In 2021, US companies generated $2.77 trillion in profits—the largest ever recorded in history. This is a significant increase since 2000 when corporate profits totaled $786 billion. Social progress, on the other hand, shows a very different picture. From 2000 to 2021, progress on the United Nations Sustainable Development Goals has been anemic, registering less than 10 percent growth over 20 years.

What explains this massive split between the corporate and the social sectors? One explanation could be the role of data. In other words, companies are benefiting from a culture of using data to make decisions. Some refer to this as the “data divide”—the increasing gap between the use of data to maximize profit and the use of data to solve social problems.

According to a survey commissioned by IBM in 2022, 77 percent of companies reported they were already using artificial intelligence or were exploring how to use artificial intelligence in their business. In contrast, a 2017 report found that only 5 percent of nonprofits were using artificial intelligence, and only 28 percent of nonprofits were using data for predictive or prescriptive purposes. The public sector isn’t much different. While government agencies worldwide face enormous challenges in leveraging their data to deliver services effectively and efficiently, 89 percent of public sector respondents in 2020 said they were unprepared for rapid data growth.

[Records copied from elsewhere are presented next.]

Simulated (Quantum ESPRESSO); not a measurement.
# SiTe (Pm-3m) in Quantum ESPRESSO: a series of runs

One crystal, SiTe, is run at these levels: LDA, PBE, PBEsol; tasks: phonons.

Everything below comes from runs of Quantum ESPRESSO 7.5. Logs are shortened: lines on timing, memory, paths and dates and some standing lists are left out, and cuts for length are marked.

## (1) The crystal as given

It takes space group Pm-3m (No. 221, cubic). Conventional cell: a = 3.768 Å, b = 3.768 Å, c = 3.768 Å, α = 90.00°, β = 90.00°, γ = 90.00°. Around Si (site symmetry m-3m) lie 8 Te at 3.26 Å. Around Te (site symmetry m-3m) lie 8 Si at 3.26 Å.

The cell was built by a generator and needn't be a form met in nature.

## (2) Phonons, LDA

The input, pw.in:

The fact is, we are in a transformative era where the speed of technological advances and exponential data growth has already changed how we work and live. Thus, it is highly plausible that this data divide between the corporate and social sectors could be a key differentiator in overall progress. The same 2017 survey of nonprofits conducted by IBM found that 78 percent of nonprofits with advanced analytics capabilities reported higher effectiveness in performing their missions.

So, if there is such an obvious correlation between data and progress, why aren’t more nonprofits and social sector organizations using data?

Early research to understand the lack of data adoption has primarily focused on the organizational level. This important work has uncovered real barriers: lack of investment capital, lack of internal capacity, cultural barriers, lack of technology innovation, limited access to data scientists, and more. According to IBM’s research, “While these [budget, technology, and talent] barriers are common across sectors, nuances of the nonprofit industry intensify the effects. In the private sector, market forces drive investment in data to stay competitive. Conversely, nonprofits struggle with raising funds for what is considered internal overhead investments, as funding is often restricted to programmatic activities.